Indian Energy Security and Biofuel Strategy
Place: India • Dates: 2009-10 • Partner: ADB
Project Summary
The emergence of biofuel energy offers the prospect of significant climate change mitigation, as well as greater energy independence for many countries. At the same time, biofuel represents an unusual precedent in economics, the possibility of substitution between two essential but very different commodities, energy and food. The first characteristic has dramatically heightened interest in biofuel production around the world. Intensified concerns about greenhouse gas stabilization and rapid innovation portend a booming new agribusiness energy industry, with pervasive induced effects on transportation and related sectors.
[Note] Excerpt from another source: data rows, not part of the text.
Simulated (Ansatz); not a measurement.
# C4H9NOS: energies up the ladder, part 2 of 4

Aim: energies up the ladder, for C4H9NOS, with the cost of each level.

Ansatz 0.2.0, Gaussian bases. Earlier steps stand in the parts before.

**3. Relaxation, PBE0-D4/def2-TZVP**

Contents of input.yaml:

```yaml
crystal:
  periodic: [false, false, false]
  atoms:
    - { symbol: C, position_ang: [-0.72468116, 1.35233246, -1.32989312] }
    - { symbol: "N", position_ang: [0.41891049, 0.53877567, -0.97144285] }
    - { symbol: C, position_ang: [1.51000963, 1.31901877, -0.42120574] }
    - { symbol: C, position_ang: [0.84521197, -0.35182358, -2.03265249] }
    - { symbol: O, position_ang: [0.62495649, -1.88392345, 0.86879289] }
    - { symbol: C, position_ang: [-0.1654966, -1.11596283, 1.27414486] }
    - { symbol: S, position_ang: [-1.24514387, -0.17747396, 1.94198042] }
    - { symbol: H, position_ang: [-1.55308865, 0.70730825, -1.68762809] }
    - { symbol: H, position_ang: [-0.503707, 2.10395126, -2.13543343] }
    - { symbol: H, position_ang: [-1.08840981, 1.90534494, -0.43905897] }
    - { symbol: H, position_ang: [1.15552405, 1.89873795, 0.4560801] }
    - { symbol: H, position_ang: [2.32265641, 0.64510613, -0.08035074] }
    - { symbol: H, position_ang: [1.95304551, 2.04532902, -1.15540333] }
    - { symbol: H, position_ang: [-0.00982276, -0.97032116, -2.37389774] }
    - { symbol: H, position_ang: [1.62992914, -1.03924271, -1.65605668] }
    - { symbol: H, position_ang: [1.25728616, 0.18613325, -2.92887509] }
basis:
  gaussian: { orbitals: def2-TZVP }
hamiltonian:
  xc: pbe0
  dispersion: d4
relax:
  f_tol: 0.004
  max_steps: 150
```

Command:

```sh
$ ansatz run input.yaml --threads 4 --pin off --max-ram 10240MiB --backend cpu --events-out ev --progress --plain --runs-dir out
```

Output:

For lower income countries like India, fossil fuels pose two risks – global warming pollution and price inflation. Alternative energy development can address the former, but only some sources represent appropriate magnitudes to affect the latter. Because India imports over two thirds of its conventional energy fuels, it will remain a price taker in oil markets. Strategies for alternative transport fuel development, such as biodiesel from oil crops, need to be seen in this light. Biofuels have at best uncertain net effects on GHG emissions, and because they recruit (even marginal) agricultural resources, they can offer significant relief against rising conventional energy prices only if the combined direct cost of production and indirect cost of diverted agrifood resources.
In this report, we examine the evidence on emerging global energy price trends and assess alternative approaches India might take to the prospect of rising oil prices. In the context of biodiesel, even projects that could displace at 20 percent of domestic diesel supply, and therefore will have limited impact on energy price inflation. To offset this kind of adversity, especially for the poor, we examine two main alternative strategies, promoting energy efficiency and agricultural productivity. The former takes a demand- side management approach to energy scarcity (as well as GHG emissions), and is shown to promote both growth and rising domestic real incomes. The latter strategy aims to offset cost of living risks where the poor are most vulnerable, in agrifood commodities. Here we find that even modest improvements in agrifood productivity can offset adverse livelihoods effects of much higher energy prices, even promoting growth and higher real employment and wages in the process. The main conclusion of this analysis is that the best response to energy price risk, as well as fossil fuel emissions, may be more indirect than domestic fuel substitution. While there single policy can meet all needs for sustainable growth, efficiency and productivity oriented approaches to both energy and food scarcity should be seriously considered.